Georg Michael Dødelein Reiss (August 12, 1861 – January 25, 1914) was a Norwegian lawyer, composer, and musicologist.[1] In 1913 he became the first Norwegian to receive a doctorate on a music theory subject.[2][3]

Reiss was trained as a lawyer; he received his candidate of law degree in 1886, and he started working as a secretary in the Ministry of Culture and Church Affairs in 1899.[2] He was a pupil of Ludvig Mathias Lindeman, Otto Winter-Hjelm, and Christian Cappelen.[1] Later he also studied at the Academy of Music in Berlin. He was organist at Saint Peter's Church (since 1962 Sofienberg Church) in Kristiania from 1893 to 1914,[1][2] and he was a music reviewer for Dagbladet from 1893 to 1896, for Nordisk Musikrevue from 1903 to 1906, and for Verdens Gang from 1904 onward.[3] Reiss himself wrote a church cantata in 1902, and other compositions for voice and choir, including an eight-part kyrie.[1]
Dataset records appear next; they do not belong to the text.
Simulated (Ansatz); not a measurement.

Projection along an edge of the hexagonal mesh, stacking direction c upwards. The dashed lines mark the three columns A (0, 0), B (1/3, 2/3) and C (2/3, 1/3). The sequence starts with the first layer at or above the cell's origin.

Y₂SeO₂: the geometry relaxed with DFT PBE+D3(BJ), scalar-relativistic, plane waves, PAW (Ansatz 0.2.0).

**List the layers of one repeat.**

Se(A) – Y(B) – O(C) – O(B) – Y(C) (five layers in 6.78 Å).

With support from the Nansen Foundation and as a government scholar starting in 1908, Reiss studied neume notation, paleography, and medieval music theory, published manuscripts from the National Archives, worked on two sequences for Saint Olav, and received a PhD in 1913 with his dissertation Musiken ved den middelalderlige Olavsdyrkelse i Norden (Music in the Medieval Olav Cult in the Nordic Countries), which was Norway's first doctorate in music history.[2][3]